SENEGAL

New minister sets out higher education plans

Audits to improve university management and a national consultation on higher education were announced by Senegal’s new Minister for Higher Education and Research Professor Mary Teuw Niane at his first interministerial council meeting held for the new academic year.

Le Soleil of Dakar reported that Niane’s great ambition was to achieve a process of progress and efficiency. “Our only concern is to improve the system,” the paper reported him as saying.

To improve higher education governance, which was essential in the current circumstances of scarce resources, the government would carry out audits on five public universities – Dakar, Ziguinchor, Bambèye, Gaston Berger and Thiès – and the École Polytechnique in Thiès, announced Niane, whose last job was as rector of the University of Gaston Berger in Saint-Louis.

“We shall examine the receipts and expenses, debts, and financial and administrative management of the public higher education institutions, as well as student affairs centres,” he said.

Niane said the universities’ finances consisted of many debts and deficits, and most funding was used for social purposes. “The result is a weak allocation of resources for spending on education and research,” he explained.

Challenges included insufficient funding, severe overcrowding, lack of balance in the distribution of students between the universities, a poor teacher-student ratio and lack of infrastructure.

On the last point he promised building works would be completed, and announced the opening of a new institute of higher vocational education in Thiès with 300 students, and the commencement soon of construction of the University of Sine-Seloum.

Niane also announced details of a national consultation on higher education, to take place from the beginning of December to the end of March. This forum would give all interested parties the opportunity to focus on difficulties and to make proposals and recommendations for higher education, he said.

And according to Wal Fadjri of Dakar, students from the department of economic and social sciences (SES) of Thiès University demonstrated earlier this month, demanding the resignation of the director of the university whom they accused of incompetence.

The students accused Ibrahima Ndiaye of causing “all their problems”, reported the paper, specifically failure to comply with an arrangement set up two years ago to reduce the gap caused by the late start of courses when the university was created in 2007.

This year courses had begun in April, and if nothing was done three-year degrees would take four years to complete.

Cheikh Tidiane Siby, representative of the department’s students’ association, said the problem was due to “the director’s incompetence and laxity”. Siby claimed Ndiaye allowed tenured lecturers to go on long trips in the middle of the university year, and administrative staff spent all their time in social networks on the internet with the director’s complicity.

Part-time staff, who covered 85% of teaching, were increasingly absent because of non-payment of their salaries or “lack of petrol to go and look for them”.

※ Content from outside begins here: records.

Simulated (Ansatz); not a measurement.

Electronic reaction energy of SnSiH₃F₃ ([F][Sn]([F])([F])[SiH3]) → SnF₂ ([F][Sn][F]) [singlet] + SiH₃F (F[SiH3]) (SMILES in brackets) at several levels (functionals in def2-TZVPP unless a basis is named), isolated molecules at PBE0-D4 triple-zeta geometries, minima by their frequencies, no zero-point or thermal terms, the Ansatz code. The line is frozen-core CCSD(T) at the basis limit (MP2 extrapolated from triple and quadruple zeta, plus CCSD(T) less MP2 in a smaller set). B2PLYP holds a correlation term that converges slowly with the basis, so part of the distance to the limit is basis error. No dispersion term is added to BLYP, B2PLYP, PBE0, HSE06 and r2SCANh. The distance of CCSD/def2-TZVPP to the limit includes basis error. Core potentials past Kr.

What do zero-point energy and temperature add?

But, reported Thiès Info, Ndiaye said he had not yet completed his term and was not planning to resign. “In any case the students do not have the power to make me leave. It is unthinkable to say that the SES licence takes five years of study – that’s quite the opposite of what happens; after three years of education a good student passes it,” he was quoted as saying.

* This article is drawn from local media. University World News cannot vouch for the accuracy of the original report.